Proving that $HK$ is a subgroup iff $HK = KH$. Is my proof correct?

Question

Here $HK = \{hk :h \in H, k \in K\}$, $KH= \{kh :h \in H, k \in K\}$ and $H$ and $K$ are subgroups of a group $G$.

$\implies$: Let $HK$ be a subgroup and $e$ be its neutral element. Let $x \in KH$. Then there exist $h \in H$ and $k \in K$ such that $x = kh$. Since $k = \underbrace{e}_{\displaystyle{\in H \text{ }}} \underbrace{k}_{\displaystyle{\in K}}$, $k \in HK$. Similarly, we have that $h \in HK.$ Since $HK$ is a group, it's closed, therefore $kh \in HK$. So $KH \subseteq HK$. Now, let $y \in HK$. In a group, every element is the inverse of another element in that group, so we can write $y = (\underbrace{hk}_{\displaystyle{\in HK}})^{-1} = k^{-1}h^{-1}$, so $y \in KH$ and we're done.

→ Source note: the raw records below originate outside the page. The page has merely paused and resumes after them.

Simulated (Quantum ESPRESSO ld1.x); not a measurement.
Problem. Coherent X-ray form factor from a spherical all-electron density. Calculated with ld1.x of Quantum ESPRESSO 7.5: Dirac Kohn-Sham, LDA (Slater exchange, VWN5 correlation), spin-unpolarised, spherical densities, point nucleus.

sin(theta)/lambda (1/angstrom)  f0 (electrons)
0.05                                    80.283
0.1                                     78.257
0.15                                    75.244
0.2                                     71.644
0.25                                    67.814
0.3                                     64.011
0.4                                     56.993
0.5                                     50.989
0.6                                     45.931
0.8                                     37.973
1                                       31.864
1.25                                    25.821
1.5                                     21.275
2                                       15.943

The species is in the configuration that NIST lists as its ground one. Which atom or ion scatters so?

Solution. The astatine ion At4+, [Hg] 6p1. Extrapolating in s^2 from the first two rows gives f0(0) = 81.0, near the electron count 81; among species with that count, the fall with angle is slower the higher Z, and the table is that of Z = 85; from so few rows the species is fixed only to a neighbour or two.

$\impliedby$: Suppose $HK = KH$. Take $a = h_1k_1 \in HK$ and $b = h_2k_2 \in HK$. Then $ab = h_1\underbrace{k_1 h_2}_{\displaystyle{=hk}}k_2 = h_1hkk_2 \in HK$. Since $H$ and $K$ are subgroups, then $e \in HK$. At last, for any $x = hk \in HK$, $x^{-1} = k^{-1}h^{-1} \in HK$, since $HK = KH$.

Answer 1

It is all correct.

For $\Longrightarrow$, I first thought that when you arrived at $HK\subseteq KH$ you could have concluded by symmetry, but the assumption is not symmetric in that case. This makes your proof even more beautiful.

Answer 2

For a cleaner proof:

First suppose $HK = KH$, let $x,y \in HK$ I claim $xy^{-1} \in HK$. We have that $x=h_1k_1, y=h_2k_2$ for some $h_1,h_2 \in H, k_1,k_2 \in K$. Then

\begin{align} xy^{-1}&=(h_1k_1)(h_2k_2)^{-1}\\ &=h_1k_1k_2^{-1}h_2^{-1}\\ &= h_1k_3h_3 & \text{putting $k_3:=k_1k_2^{-1},h_3:=h_2^{-1}$}\\ &= h_1h_4k_4 & \text{as $HK=KH$}\\ &\in HK \end{align}

Thus $HK \leq G$ is a subgroup.

Conversely suppose $HK \leq G$ is a subgroup. It is clear by closures that $KH \subset HK$. To see the reverse containment let $x \in HK$ then as $HK$ is a subgroup, $x$ is the inverse of some element of $HK$. That is,

\begin{align} x&= (hk)^{-1}\\ &= k^{-1}h^{-1}\\ &\in KH \end{align}

Thus $HK \subset KH$ and we have $HK=KH$.